Why I Chose to Study Politics and Portuguese

by | Jan 9, 2024 | Languages and Cultures, Politics, Philosophy and Economics, Undergraduate | 0 comments

Hi, I’m Daniel and I study Politics and Portuguese; it is a 4 year degree with a year abroad where you can choose to study and/or work in a Portuguese speaking country. I chose this degree to learn about Portuguese culture to further connect with my heritage while also studying politics which I strongly enjoy here at Manchester.
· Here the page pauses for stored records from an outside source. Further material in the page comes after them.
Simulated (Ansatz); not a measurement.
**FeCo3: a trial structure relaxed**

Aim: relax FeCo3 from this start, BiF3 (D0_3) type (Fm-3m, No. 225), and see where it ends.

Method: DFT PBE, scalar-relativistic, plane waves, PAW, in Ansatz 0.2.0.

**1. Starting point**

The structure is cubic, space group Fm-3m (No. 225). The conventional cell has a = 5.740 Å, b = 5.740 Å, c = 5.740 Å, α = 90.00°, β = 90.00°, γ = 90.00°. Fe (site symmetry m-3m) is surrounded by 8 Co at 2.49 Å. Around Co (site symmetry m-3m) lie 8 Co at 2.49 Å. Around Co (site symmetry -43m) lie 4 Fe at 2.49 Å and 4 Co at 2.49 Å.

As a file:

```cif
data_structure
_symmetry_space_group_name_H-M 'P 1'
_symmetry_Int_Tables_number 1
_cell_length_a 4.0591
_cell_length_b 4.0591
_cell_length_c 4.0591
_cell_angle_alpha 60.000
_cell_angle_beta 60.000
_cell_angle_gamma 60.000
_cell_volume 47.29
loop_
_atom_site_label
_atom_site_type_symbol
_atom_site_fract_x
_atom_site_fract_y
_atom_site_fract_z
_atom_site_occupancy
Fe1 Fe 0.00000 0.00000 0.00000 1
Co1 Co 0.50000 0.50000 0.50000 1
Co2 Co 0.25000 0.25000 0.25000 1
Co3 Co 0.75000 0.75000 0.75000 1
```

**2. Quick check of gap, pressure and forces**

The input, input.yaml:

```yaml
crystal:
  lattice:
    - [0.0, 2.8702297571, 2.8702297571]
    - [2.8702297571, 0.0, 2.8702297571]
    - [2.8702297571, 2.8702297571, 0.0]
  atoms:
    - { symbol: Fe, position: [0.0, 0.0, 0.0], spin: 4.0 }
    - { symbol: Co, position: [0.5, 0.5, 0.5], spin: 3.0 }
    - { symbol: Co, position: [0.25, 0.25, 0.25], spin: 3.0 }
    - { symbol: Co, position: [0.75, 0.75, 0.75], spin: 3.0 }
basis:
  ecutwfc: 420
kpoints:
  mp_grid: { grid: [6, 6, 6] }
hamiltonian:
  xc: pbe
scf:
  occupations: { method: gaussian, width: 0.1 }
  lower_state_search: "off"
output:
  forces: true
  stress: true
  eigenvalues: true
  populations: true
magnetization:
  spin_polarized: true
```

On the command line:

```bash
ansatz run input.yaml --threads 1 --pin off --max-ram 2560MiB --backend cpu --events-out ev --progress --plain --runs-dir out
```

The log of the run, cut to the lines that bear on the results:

The course structure was pretty straight forwards for me, I was automatically enrolled in the Portuguese language modules (Portuguese 1 and 2) and also the culture module for Portuguese; after I had the choice to pick between a variety of Politics modules; when choosing modules I looked at modules in the second year to see what they required from first year module options. If you are struggling with module selection, like I was, there is support that helped me at the Samuel Alexander Building. In second year you choose between or select two different Portuguese culture modules and you also enrol in one Portuguese language module. In second year there is more choice of Politics modules which you select 60 credits of; if you only select one (and not two) of the Lusophone Culture modules, you can enrol in a free module from another course such as Art history, Ancient history or many others; you can also look at selecting modules from the University College for Interdisciplinary Learning (UCIL) which uses a blended approach of in person and online learning.

My favourite module of first year was Comparative Politics. Looking at a variety of countries throughout the module was very insightful as it was not as eurocentric as I thought it might be, and also what made it so good were the engaging tutorials where there was lots of student participation (because participation counted twords five percent of our grade). Like with many modules in general the more you engage in seminars and language classes the more you will get out of them. The better my tutorials were, the better I found the module; tutorials are incredibly useful for essays as you get instant feedback on your ideas and interpretations of your readings. Of my Portuguese courses I enjoyed both semesters of the Introduction to the Cultures of the Lusophone World; the module is structured as a 20 credit module where I studied Portuguese and Lusophone African history and literature in the first semester and then Brazillian history and literature in the second semester, this module had both essay and exam components to the assessment. I personally preferred having essays rather than exams as there is more time to work on an essay, for others they might prefer how they perform in timed conditions, so selecting modules that are assessed in a way you feel that you can do your best in is important.

Most language opportunities are aimed at Spanish courses, but you can definitely take advantage of getting wider knowledge about the Hispanic world if you choose to; however I would highly recommend taking advantage of Café Lusófono, a fairly regular event where Portuguese learners and fluent speakers come to chat and practice language skills; there are also free snacks and coffee. It’s also a great place to learn more about the year abroad from fourth year students. There are lots of societies at Manchester that can help you find internships as well as the Careers Service which sends regular emails of new opportunities. To get more experience volunteering, there are also plenty of ways to get involved within societies, hall executive committees and as course representatives where you can meet others with similar interests to you; you might also consider taking up paid roles at the university.

Definitely consider studying here not only for your studies but to enrich your life more broadly with the various activities around the city that you may be interested in.